THIS OPINION HAS NO PRECEDENTIAL VALUE. IT SHOULD NOT BE CITED OR RELIED ON AS PRECEDENT IN ANY PROCEEDING EXCEPT AS PROVIDED BY RULE 268(d)(2), SCACR.
THE STATE OF SOUTH CAROLINA
In The Court of Appeals
Sharron R. Latta, f/k/a Sharron R. Dowless, Respondent,
Donnie R. Phillips, Appellant.
Appeal From Horry County
Steven H. John, Circuit Court Judge
Unpublished Opinion No. 2012-UP-036
Submitted January 3, 2012 – Filed January 25, 2012
AFFIRMED IN PART, REVERSED IN PART, AND REMANDED
Johnny Gardner and Jonathan Hiller, both of Conway, for Appellant.
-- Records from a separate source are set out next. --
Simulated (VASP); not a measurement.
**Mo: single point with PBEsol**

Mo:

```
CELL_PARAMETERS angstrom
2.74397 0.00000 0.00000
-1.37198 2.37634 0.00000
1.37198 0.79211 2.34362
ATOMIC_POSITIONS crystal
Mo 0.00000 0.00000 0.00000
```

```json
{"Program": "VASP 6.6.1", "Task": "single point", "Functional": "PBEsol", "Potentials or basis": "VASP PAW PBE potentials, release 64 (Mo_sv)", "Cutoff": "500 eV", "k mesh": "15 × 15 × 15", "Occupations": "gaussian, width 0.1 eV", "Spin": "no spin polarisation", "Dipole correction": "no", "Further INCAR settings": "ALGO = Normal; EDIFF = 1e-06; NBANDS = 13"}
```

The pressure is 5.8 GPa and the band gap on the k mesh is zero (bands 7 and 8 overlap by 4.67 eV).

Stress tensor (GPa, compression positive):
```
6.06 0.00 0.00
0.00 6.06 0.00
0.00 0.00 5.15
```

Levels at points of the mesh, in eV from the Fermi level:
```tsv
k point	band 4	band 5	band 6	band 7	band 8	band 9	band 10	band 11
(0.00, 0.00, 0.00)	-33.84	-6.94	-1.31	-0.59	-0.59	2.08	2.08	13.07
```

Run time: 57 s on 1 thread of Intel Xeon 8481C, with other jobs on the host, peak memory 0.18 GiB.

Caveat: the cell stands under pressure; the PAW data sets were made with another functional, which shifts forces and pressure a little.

William Paul Young, of North Myrtle Beach, for Respondent.
PER CURIAM: Donnie R. Phillips appeals the circuit court's order finding he defaulted on a promissory note. On appeal, Phillips argues the circuit court erred in finding (1) the interest rate pursuant to the promissory note was fifteen percent per annum and (2) an $8,500 payment from Sharron R. Latta constituted an advancement under the promissory note. We reverse.
1. "One cardinal rule of contract interpretation is to ascertain and give effect to the intention of the parties." S.C. Dep't of Transp. v. M & T Enters. of Mount Pleasant, LLC, 379 S.C. 645, 655, 667 S.E.2d 7, 12 (Ct. App. 2008) (citation omitted). "To determine the intention of the parties, the court must first look at the language of the contract." Id. at 655, 667 S.E.2d at 12-13 (citation and quotation marks omitted). "The construction of a clear and unambiguous contract presents a question of law for the court." Id. at 655, 667 S.E.2d at 13 (citation omitted). "Questions of law may be decided with no particular deference to the [circuit] court." Id. at 654, 667 S.E.2d at 12 (citation omitted). "It is also a question of law whether the language of a contract is ambiguous." Id. at 655, 667 S.E.2d at 13 (citation omitted). "When a contract is unambiguous, clear, and explicit, it must be construed according to the terms the parties have used, to be taken and understood in their plain, ordinary, and popular sense." Id. "Where an agreement is clear and capable of legal construction, the court's only function is to interpret its lawful meaning and the intention of the parties as found within the agreement and give effect to it." Id. (citation omitted). "A court must enforce an unambiguous contract according to its terms regardless of its wisdom or folly, apparent unreasonableness, or the parties' failure to guard their rights carefully." Id. (citation omitted).
We find the circuit court erred in determining the promissory note set forth an annual fifteen percent interest rate. In this case, the promissory note provides that the interest will be fifteen percent of the $100,000 principal, payable at the closing of the house built on lot #6. Thus, under the plain and unambiguous terms of the promissory note, Latta was entitled to $15,000- in interest at the house closing in August of 2006. Accordingly, the circuit court erred in finding Phillips accumulated $40,322.60 in interest based on an annual accrual rate of fifteen percent.
The contract was silent as to the interest rate upon defaulting on a promissory note. Nonetheless, the circuit court erred in determining the interest rate for default was fifteen percent per annum. South Carolina's courts have held that the interest rate for default when the contract is silent about default shall be the statutory legal interest rate. See Langston v. S.C. R.R., 2 S.C. 248, 254 (1871). Accordingly, we reverse and remand to the circuit court to recalculate the interest Phillips accrued on the default of the promissory note.
2. We affirm the circuit court's finding that an $8,500 payment from Latta constituted an advancement under the promissory note. The evidence before this court supports the circuit court's finding that the operative language of the promissory note did not limit Phillips's obligation to repay only those advancements that were used for the construction of a home identified in the promissory note.
AFFIRMED IN PART, REVERSED IN PART, AND REMANDED.
FEW, C.J., and THOMAS and KONDUROS, JJ., concur.
 We decide this case without oral argument pursuant to Rule 215, SCACR.